Insight

Considerations in purchasing a unionized business

Key legal and operational issues to evaluate when acquiring a business with a union workforce.

Gary R. Pannone

Gary R. Pannone

March 28, 2022 10:25 AM

When purchasing a business with a collective bargaining agreement or CBA, buyers should take steps before closing to protect their legal position and understand their obligations to union-represented employees. Union status can also affect transaction structure, post-closing operations and long-term labor costs.

Summary
  • Business buyers dealing with collective bargaining agreements should strategize pre-closing to understand union obligations and how to structure deals for transaction and operational flexibility.
  • Asset purchases offer more flexibility than stock acquisitions, potentially bypassing obligations to recognize existing unions, which could impact long-term labor costs.
  • Early legal reviews and strategic communication can help avoid unintended obligations, ensuring smoother integration and long-term stability post-purchase.
  • Neglecting union and successor status considerations may lead to operational challenges and cost inefficiencies, highlighting the need for proactive planning.
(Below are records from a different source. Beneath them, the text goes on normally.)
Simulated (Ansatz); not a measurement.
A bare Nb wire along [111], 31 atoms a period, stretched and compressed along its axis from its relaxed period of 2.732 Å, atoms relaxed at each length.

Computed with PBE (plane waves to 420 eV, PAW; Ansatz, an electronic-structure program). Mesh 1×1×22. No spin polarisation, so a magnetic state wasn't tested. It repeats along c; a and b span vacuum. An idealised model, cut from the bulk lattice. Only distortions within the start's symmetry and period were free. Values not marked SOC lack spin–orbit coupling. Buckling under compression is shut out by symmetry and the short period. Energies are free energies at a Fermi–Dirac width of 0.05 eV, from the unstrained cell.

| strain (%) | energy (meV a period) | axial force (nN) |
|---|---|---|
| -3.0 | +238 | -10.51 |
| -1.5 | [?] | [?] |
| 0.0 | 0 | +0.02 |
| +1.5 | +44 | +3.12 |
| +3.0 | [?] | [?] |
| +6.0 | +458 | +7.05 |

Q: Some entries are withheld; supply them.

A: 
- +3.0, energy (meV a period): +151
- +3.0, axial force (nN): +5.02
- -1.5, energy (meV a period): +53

Structuring the Deal and Union Considerations

How the deal is structured plays a central role in determining the buyer’s relationship with the union. In a stock acquisition, the buyer effectively steps into the seller’s role and remains bound by the existing collective bargaining agreement for its remaining term. This limits the buyer’s ability to change wages, benefits or other employment terms covered by the agreement.

An asset purchase can offer more flexibility. In some cases, the buyer may not be required to assume the existing collective bargaining agreement or recognize the union at all. That said, recognition obligations can still arise if two conditions are met: a majority of the buyer’s workforce consists of the seller’s former employees and the business continues to operate in substantially the same manner.

If the buyer does not hire the seller’s employees or integrates only a portion of union-represented employees into a broader, existing workforce, there may be grounds to argue that no ongoing bargaining obligation exists.

Key Questions and Successor Considerations

Whether a buyer must recognize the seller’s union often depends on the degree of continuity between the seller’s and buyer’s operations. If the buyer hires few or none of the seller’s employees, the buyer may not be viewed as a successor employer. When analyzing successor status in an asset transaction, several factors are considered, including:

  • The percentage of the seller’s employees hired by the buyer
  • Whether wages, benefits and working conditions remain the same
  • Whether the buyer uses the same equipment or produces the same products
  • Changes in management structure
  • The level of integration between existing employees and those hired from the seller

If the buyer’s operations differ materially from the seller’s and employees perform different work, the obligation to recognize the union may not apply. Buyers should evaluate their operational plans well in advance of closing to avoid unintentionally waiving rights or assuming unnecessary obligations.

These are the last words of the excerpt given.